Pages

Friday, November 27, 2009

Excessive Pass-Through Costs

Last month, the FAR councils published an interim rule that limits excessive pass-through costs charged to Government contracts. The limit on excessive pass-through costs has applied to DoD contracts since 2007. The new interim rule covers all Government contracts.

 We will discuss how the new rule works, but first, some definitions.
  • Pass-through costs are defined as indirect costs and profit or fee.
  • Excessive pass-through costs arise when a contractor (or a higher-tier subcontractor) subcontracts out all or a substantial portion of the work and adds no or negligible value to contract performance. Excessive pass-through indirect costs are unallowable.
  • No or negligible value means that the contractor cannot demonstrate to the contracting officer that its effort added value to the contract in accomplishing the work performed under the contract.
  • Added value means that the contractor performs subcontract management functions that the contracting officer determines are a benefit to the Government (e.g. processing orders of parts or services, maintaining inventory, reducing delivery lead times, managing multiple sources for contract requirements, coordinating deliveries, and performing quality assurance functions.
For DoD contracts, this regulation applies to negotiated cost-type and fixed price contracts greater than $650 thousand (cost or pricing data threshold). For civilian agencies, it apples to cost-type contracts over $100 thousand (simplified acquisition threshold).
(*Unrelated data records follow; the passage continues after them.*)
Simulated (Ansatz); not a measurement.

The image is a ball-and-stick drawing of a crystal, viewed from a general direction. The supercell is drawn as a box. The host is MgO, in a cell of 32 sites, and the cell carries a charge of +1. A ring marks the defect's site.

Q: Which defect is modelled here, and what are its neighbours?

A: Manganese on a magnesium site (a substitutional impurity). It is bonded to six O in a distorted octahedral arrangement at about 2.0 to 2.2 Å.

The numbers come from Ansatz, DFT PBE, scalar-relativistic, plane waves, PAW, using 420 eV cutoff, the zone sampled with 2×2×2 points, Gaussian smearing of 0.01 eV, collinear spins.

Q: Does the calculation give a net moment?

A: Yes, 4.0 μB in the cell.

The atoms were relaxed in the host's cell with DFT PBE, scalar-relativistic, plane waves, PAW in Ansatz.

The interim rule includes requirements for both offerors/contractors and Government contracting officers.

Proposal preparation phase:
  1. Offerors must identify the total cost of the work to be performed by the offer and the total cost of the work to be performed by each subcontractor.
  2. If the offeror intends to subcontract more than 70 percent of the total cost of work to be performed under the contract, the offeror shall identify
    • the amount of indirect costs and profit/fee applicable to the work to be performed by subcontractors
    • a description of the added value provided by the offeror as related to the work to be performed by the subcontractors
Negotiation and award phase:
  • If the offeror intends to subcontract more than 70 percent of the cost of work to be performed, the contracting officer must make an affirmative determination that pass-through costs are not excessive.
After contract award phase:
  1. Contractor must notify the contracting officer (in writing) if it changes the amount of subcontract effort after award such that it exceeds 70 percent of the total cost of work to be performed.
    • must identify the revised cost of the subcontract effort.
    • must include verification that the contractor will provide added value
  2. If the contracting officer determines that excessive pass-through charges, the Government can recover.
    • for cost-type contracts - unallowable for reimbursement
    • for fixed price contracts - contract price reduction
  3. Contracting officer or authorized representative (e.g. DCAA) has right to examine and audit contractor records necessary to determine whether the contractor proposed, billed, or claimed excessive pass-through charges.
PNWC observations.

  1. A contractor's G&A base will influence whether indirect pass-through costs are excessive. The three most common G&A allocation bases are total cost input (TCI), modified TCI (excludes subcontract costs) and single-element (usually direct labor costs). Modified TCI and single-element allocation bases already exclude subcontract costs which means that subcontract costs are not burdened with G&A and therefore could not have excessive pass-through indirect costs.
  2. Profit/Fee percentages might already reflect the anticipated level of subcontracting. When the Government uses the weighted guidelines method to establish negotiation targets for profit or fee (most of the time), it assigns weights to various risk factors. One of those factors is the degree of management effort necessary to ensure that contract requirements are met. Many contracting officers weight this element lower when the offeror has proposed significant subcontract costs.
  3. Subjectivity of the contracting officer determination: The determination of whether contractor activities benefit the Government include an assessment of such things as processing orders of parts or services, maintaining inventory, reducing delivery lead times, managing multiple sources for contract requirements, coordinating deliveries, performing quality assurance functions. This is a very subjective assessment and contractors should not underestimate the benefit of "good writing" when describing the value it intends to add to the subcontracted effort. 
  4. GAO Review: The GAO reviewed DoD implementation of the earlier interim regulation (see GAO-08-269, Contract Risk a Key Factor in Assessing Excessive Pass-Through Charges). The GAO stated that contracting officers needed guidance in how to assess whether proposed pass-through costs are reasonable for the work performed. Additionally, they should obtain DCMA and DCAA input. DoD responded that it willl issue guidance once the regulation becomes final.